Handle Type 4 queries?These are not difficult.
You can replace them with a type 1 and type 2 query:
- For all $$$i \in [l,r]$$$, change $$$A_i$$$ to $$$\max(A_i, v)$$$
- For all $$$i \in [l,r]$$$, change $$$A_i$$$ to $$$\min(A_i, v)$$$
Final Code#include <bits/stdc++.h>
using namespace std;
using ll = long long;
const int mxN = (int) 1e6 + 10;
const ll INF = (ll) 1e18;
int n, q;
ll A[mxN];
array<ll, 3> seg[mxN * 2], Init = {INF, -INF, 0ll};
void apply(int p, ll a, ll b, ll c) {
seg[p][0] = min(a, max(seg[p][0] + c, b));
seg[p][1] = max(seg[p][1] + c, b);
seg[p][2] += c;
}
void prop(int p, int l, int r) {
if (l == r or seg[p] == Init)
return;
int mid = (l + r) / 2;
int rp = p + 2 * (mid - l + 1);
auto [a, b, c] = seg[p]; // push down
apply(p + 1, a, b, c), apply(rp, a, b, c);
seg[p] = Init;
}
void upd(int i, int j, ll a, ll b, ll c, int p = 0, int l = 1, int r = n) {
if (i > j or i > r or j < l)
return;
if (i <= l and r <= j) {
apply(p, a, b, c);
return;
}
prop(p, l, r); // propagate to preserve order
int mid = (l + r) / 2;
int rp = p + 2 * (mid - l + 1);
upd(i, j, a, b, c, p + 1, l, mid);
upd(i, j, a, b, c, rp, mid + 1, r);
}
ll query(int i, int p = 0, int l = 1, int r = n) {
if (l == r)
return min(seg[p][0], max(A[l] + seg[p][2], seg[p][1]));
prop(p, l, r); // propagate to preserve order
int mid = (l + r) / 2;
int rp = p + 2 * (mid - l + 1);
if (i <= mid)
return query(i, p + 1, l, mid);
return query(i, rp, mid + 1, r);
}
int main() {
cin >> n >> q;
for (int i = 1; i <= n; i++)
cin >> A[i];
fill(seg, seg + n * 2, Init);
for (int i = 1; i <= n; i++)
upd(i, i, INF, A[i], 0); // too lazy to build in O(N) :P
for (int i = 0; i < q; i++) {
ll t, l, r, v, a, b, c;
cin >> t;
if (t == 1) {
cin >> l >> r >> v;
a = INF, b = v, c = 0;
upd(l, r, a, b, c);
} else if (t == 2) {
cin >> l >> r >> v;
a = v, b = -INF, c = 0;
upd(l, r, a, b, c);
} else if (t == 3) {
cin >> l >> r >> v;
a = INF, b = -INF, c = v;
upd(l, r, a, b, c);
} else if (t == 4) {
cin >> l >> r >> v;
a = INF, b = v, c = 0;
upd(l, r, a, b, c);
a = v, b = -INF, c = 0;
upd(l, r, a, b, c);
} else {
int ind;
cin >> ind;
cout << query(ind) << "\n";
}
}
}
Bonus: Solve this problem using the intuitive solution instead.

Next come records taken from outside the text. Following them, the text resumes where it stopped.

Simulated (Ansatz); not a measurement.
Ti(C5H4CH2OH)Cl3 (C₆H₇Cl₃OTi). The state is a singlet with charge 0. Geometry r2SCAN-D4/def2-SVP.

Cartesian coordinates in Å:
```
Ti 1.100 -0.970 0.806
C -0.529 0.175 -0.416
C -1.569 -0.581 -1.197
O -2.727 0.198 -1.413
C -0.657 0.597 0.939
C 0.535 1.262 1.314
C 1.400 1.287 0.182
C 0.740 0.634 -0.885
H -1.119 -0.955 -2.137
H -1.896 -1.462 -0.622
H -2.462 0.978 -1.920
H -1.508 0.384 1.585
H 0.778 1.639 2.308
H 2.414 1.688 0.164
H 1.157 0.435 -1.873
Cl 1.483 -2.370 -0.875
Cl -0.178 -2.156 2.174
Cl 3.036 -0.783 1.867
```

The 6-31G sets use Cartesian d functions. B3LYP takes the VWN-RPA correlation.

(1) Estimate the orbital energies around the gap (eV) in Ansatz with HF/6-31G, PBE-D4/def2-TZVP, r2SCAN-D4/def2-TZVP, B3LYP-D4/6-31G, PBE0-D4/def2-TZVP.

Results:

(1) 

Final time complexity: $$$\mathcal{O}(n+q\log{n})$$$
Practice problems
I'll update this list if you find any more problems
- IOI 2014 Wall
- ABC 196 E Filters
- IOI 2021 Candies (Subtask 3)
Conclusion
Thanks to madlogic for proofreading this blog and useful suggestions!
If you found this trick useful, you might as well upvote :)
In the case of any bugs or questions, feel free to let me know.
DAN4LIFE ORZ!!!!
MR.WHITEBIRD ORZ!!!!
Can you show the details for "Handle range queries?". As far as I can see it won't work and saying that this can replace seg tree beats for this type of problem is a sort of a big claim imo.
Didn't say it works for range queries, just pointed out that segtree beats can solve harder variations and is overkill in this case
Yes, lazy propagation can do many types of range-range operations — as long as you can combine updates into $$$O(1)$$$ info in a node.
But please remove the segment tree beats from the title. You're wasting time of people who think that you're proposing its easier replacement. It doesn't help that the following sentence doesn't clearly say if you can do the sum:
Sure. I've made the blog less confusing.
The idea is not related to chmin, cmax, add, and assign per se. It's just a general idea: if there is some constant $$$k$$$ such that any sequence of $$$k+1$$$ updates to a sequence of numbers can be shrunk to a sequence of $$$k$$$ updates, we can use lazy segment trees to store these updates. Then, if we only care about point queries, we can already answer them. However, if we want to answer queries of calculating some function $$$F$$$ on a segment, we also need to be able to quickly (ideally, in constant time) recalculate the value of $$$F$$$ on a segment after the application of a single update to all the elements of this segment. Hence, for example, if our query is "sum all the elements on a segment", segment trees are good to go with updates like add and assign and fail with updates like chmin and chmax. On the other hands, if our query is "find minimum on a segment", there is no trouble to add chmin and chmax updates.